After telling the parable of the sower and the seeds Jesus said, “Whoever has ears to hear, let them hear” (Mark 4:9, NIV).
In different contexts, He makes similar statements emphasizing the same message:
“Whoever has ears, let them hear what the Spirit says to the churches” (Revelation 2:7, 11, 17, 29, 3:6, 13, 22).
“My dear brothers and sisters, take note of this: Everyone should be quick to listen, slow to speak and slow to become angry” (James 2:19).
There are other topics mentioned more in the Scriptures, but I don’t believe any are as important as this one.
Listen and hear.
When parents are communicating important information to their children, it is sometimes necessary to say, “Listen to me”!
Instructors may say to their students, “Listen to this. You may see it on the exam”.

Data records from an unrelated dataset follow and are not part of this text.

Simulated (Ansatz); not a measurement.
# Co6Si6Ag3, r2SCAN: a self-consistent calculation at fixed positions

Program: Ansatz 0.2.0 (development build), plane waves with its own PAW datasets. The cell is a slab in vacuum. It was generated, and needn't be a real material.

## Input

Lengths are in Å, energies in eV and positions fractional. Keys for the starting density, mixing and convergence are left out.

Preachers may say to their congregation, “Are you listening to me? This is important”.
Husbands and wives may say to one another, “I need you to listen to me”.
The fact is, we hear countless things going on at any given moment. Try it. Try to just listen. Close your eyes, sit still, and just listen. What do you hear?
What I hear is music playing. I hear water churning in the washer and clothes tumbling in the dryer downstairs. I hear a truck rumbling as it makes its way slowly down the street. I hear so many things that I most likely would not have had I not taken the time to listen.
It is understandable. There are so many sounds infiltrating our immediate environment at any given moment that we simply become numb to them. No wonder Jesus said, “Whoever has ears to hear, let them hear.” And more specifically “Hear what the Spirit says.” His desire is not simply to hear the words and the sounds, but to absorb what is being said.
James’ admonition is not to just listen to the words, but to really hear the person who is speaking. Be quick to listen, instead of preparing what you will say when given the first opportunity.
In order to really get His message, we need to both listen and hear, focus our attention on what is being said, let it sink in, and absorb the message into our daily lives.
In order to do a good job in our profession, we much not only listen to what is being said by our boss and co-workers, we must hear what is being said and apply it.
To have a deeper level of communication with the important people in our lives, we not only need to listen to them talking, but hear what they are saying. Hear their words, their tone, their emotion, and their heart.
To truly understand what is going on in the lives of our children, we must listen- sometimes more to what is not being said than to what is. We must listen intently, even if they have not learned how to fully express what they want to say. And we must hear them.
During one of the seasons of the television series Parenthood, Camille and Zeek Braverman were having problems connecting with each other. Their counselor encouraged them to practice acknowledging when they were really hearing each other. The phrase: “I hear you and I see you” became an underlying theme for several episodes of the show, and I suspect a common phrase in the conversations of many fans of the show.
“I hear you and I see you.” I am focused on you. I am connected with you. I am in tune with what you are saying and how you are feeling.
It is important that we learn to listen and hear one another in all of our relationships. If the sounds around you are distracting you, find a way to focus in on what you really need to…which is the person who really needs you to.
Jesus was not just talking for the sake of hearing Himself speak. His words have meaning and the power to transform your relationships, with Him and with the people you love.
So listen and hear!
A Norvell Note © Copyright 2017. Tom Norvell All Rights Reserved.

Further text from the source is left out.